The text about whether ALPN is required is confusing. Why not just
require
ALPN and move one, rather than special casing it by port choice? (There
seems
to be some circular logic about requiring 5685 to support clients that
don't
do ALPN, then saying clients MUST do ALPN unless they are using port
5685.)
7.3: I agree with Adam's DISCUSS comment. And even if people decide that
the
well-known bit can be specified in CORE, I think it does future users of
a
well-known URIs for ws a disservice to make them dig through this spec
to
find the update to 6455. It would be better to pull that into a
separate
draft. That's also a material addition post IETF last call, so we should
consider
repeating the LC.
10.2: Is the registration policy "analogous to" that of [RFC7252] S12.2,
or
"identical to" it. If the answer is not "identical", then the policy
should be detailed here.
Editorial:
Figures 7 and 8: "Payload (if any)" - Can we assume that if one uses
either
extended length format, one has a payload?

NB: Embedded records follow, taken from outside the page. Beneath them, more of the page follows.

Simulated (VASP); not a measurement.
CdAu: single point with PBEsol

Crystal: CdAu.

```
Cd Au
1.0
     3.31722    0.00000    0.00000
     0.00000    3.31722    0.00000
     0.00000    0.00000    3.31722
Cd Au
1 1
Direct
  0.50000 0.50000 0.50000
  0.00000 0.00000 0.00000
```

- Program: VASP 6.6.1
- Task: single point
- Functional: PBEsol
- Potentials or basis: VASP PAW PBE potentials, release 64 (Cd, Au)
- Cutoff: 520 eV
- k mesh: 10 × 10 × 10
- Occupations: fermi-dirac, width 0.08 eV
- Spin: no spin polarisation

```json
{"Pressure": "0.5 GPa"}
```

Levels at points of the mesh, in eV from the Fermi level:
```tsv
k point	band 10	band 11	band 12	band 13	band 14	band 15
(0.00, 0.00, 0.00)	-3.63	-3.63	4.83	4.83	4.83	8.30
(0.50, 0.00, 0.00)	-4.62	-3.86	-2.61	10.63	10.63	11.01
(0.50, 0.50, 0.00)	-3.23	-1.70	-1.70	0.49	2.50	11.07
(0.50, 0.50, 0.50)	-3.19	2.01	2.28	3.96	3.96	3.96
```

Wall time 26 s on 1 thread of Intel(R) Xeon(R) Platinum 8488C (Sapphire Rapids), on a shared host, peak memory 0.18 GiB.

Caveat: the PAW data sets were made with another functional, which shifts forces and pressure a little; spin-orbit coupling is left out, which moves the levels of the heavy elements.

3.3: Is the guidance about what errors to return if you don't implement
a
server any different here than for UDP?
4.3 and 4.4 seem to primarily repeat details that are the same for WS as
for
TCP, even though the introduction to the WS part says that it won't do
that
:-)
5.3: "One CSM MUST be sent by both endpoints...": s/both/each
7.6: The "updates" in this section are confusing. I understand this to
mean
that the procedures for TCP and WS are identical to those for UDP except
for
the mentioned steps. But the language of the form of "This step from
[RFC7252] is updated to:" makes it sound like this intends to actually
change
the language in 7252 to this new language. If the latter, then that
effectively removes UDP support from 7252 as updated.
This could easily be fixed by changing that to something to the effect
of
"When using TCP, this step changes to ..."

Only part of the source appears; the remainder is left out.